Chief Information Officer

Kevin Lynch

(Photo by Andrew Daddio)

Kevin Lynch

A bright yellow seaplane glides to an elegant splash landing on Taylor Lake, and Colgate’s chief information officer smiles. Kevin Lynch, a former communications and information officer in the Air Force, said he’s always had an aviation fascination. The model plane is a kit-built radio-controlled design powered by electric motors attached to propellers.

“Those motors were originally designed to spin CDs,” he explained. Lynch builds many of his planes with simple dollar-store foam board and hot glue. “This way, it’s only a couple of bucks if (when) I crash it,” he said.

Lynch took on the position of CIO in January of 2013, following 12 years at Clarkson University. He sees his role as facilitating communication on campus (he is responsible for visitors no longer having to register their devices to use campus WiFi) and helping to focus the creative tendencies of faculty, staff, and students.

Back in his office, as Lynch described the evolving role of technology on campus, Ahmad Khazaee ’05, instructional technologist, stopped by with the latest delivery — A MakerBot 3D printer. “That’s the first step in the creation of a maker’s space,” Lynch said of a room in the works that will provide students with the tools to make things ranging from small crafts to advanced models. “People can come together to make robots, interactive art, and prototypes for new ideas. Eventually, we’ll get a laser cutter and a soldering station.”

Lynch said he also applies an open, creative mind-set to project management within the department.

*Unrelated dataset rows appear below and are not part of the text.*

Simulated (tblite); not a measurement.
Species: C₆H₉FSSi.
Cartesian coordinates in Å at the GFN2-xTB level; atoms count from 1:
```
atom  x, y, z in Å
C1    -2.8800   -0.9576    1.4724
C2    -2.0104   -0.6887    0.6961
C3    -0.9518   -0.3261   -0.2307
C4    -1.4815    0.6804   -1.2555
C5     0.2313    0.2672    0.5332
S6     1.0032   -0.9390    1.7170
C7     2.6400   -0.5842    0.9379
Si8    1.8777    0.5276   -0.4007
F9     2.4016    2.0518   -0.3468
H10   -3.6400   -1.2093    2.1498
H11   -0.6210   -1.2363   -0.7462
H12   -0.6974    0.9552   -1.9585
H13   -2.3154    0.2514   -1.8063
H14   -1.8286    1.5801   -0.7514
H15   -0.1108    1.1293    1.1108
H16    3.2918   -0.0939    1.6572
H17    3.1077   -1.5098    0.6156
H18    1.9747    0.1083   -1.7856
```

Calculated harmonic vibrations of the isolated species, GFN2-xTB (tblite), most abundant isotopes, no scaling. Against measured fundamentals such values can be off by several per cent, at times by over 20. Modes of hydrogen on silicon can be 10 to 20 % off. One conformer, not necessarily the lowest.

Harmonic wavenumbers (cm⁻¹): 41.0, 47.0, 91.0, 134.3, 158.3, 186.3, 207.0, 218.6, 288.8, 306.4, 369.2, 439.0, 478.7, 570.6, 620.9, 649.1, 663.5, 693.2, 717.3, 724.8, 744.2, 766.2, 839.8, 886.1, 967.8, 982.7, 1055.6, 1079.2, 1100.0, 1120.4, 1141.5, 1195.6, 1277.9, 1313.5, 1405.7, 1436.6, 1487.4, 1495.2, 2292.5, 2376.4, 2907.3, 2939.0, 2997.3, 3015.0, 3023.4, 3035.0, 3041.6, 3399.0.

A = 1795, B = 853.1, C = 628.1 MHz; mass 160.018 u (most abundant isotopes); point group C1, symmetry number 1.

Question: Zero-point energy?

“IT is a service organization,” he said. “We’re here to help people use technology to become more productive and efficient, but our overriding goal is to increase the personal relationships between people. Technology should not be used as a barrier or a substitute [for personal interaction].”

And while Lynch is exceptionally easy to reach, he is rarely found in his office. Lynch prefers to be out and about on campus, helping people to brainstorm and solve problems. A recent project involved overseeing the setup of 27 wireless boosters to accommodate the crowd of more than 5,000 who came to see Hillary Clinton speak.

A father of four children ranging in age from 1 to 9, Lynch said his love of technology doesn’t mean his home is extra-wired for gadgetry. In fact, he is a “cord cutter,” eschewing cable television in favor of Netflix, and he’s building a timber-frame woodshed using traditional mortise-and-tenon building methods. “The whole thing will go together with wood pegs,” he explained.

Lynch’s home, a brick federal built by Erastus Cleveland in 1802, has a creative and military connection of its own. According to historical documents, Cleveland built the Town of Madison’s first saw mill, grist mill, distillery, brewery, and cloth factory, all before fighting in the War of 1812 as a lieutenant colonel. The house makes for a good springboard for historical lessons, said Lynch, whose children are all homeschooled by his wife, Alycia.

The couple attended high school together in the nearby Vernon-Verona-Sherrill Central School District. Lynch’s mother, an artist who lives in Canastota, gives art lessons to the children on Thursdays. Lynch also coaches his son’s Lego robotics team of 9- to 14-year-olds who are also homeschooled, and members of the New-Life Christian School.

Much like deciding the kind of education his children receive, Lynch said, technology on a liberal arts campus can’t be thought of as simply doing what is trending on a national scale. Adding that any technological component should be closely considered and examined in relation to how it can help augment existing personalized learning experiences, he said, “We need to apply technologies that let Colgate be Colgate, and to be true to our model.”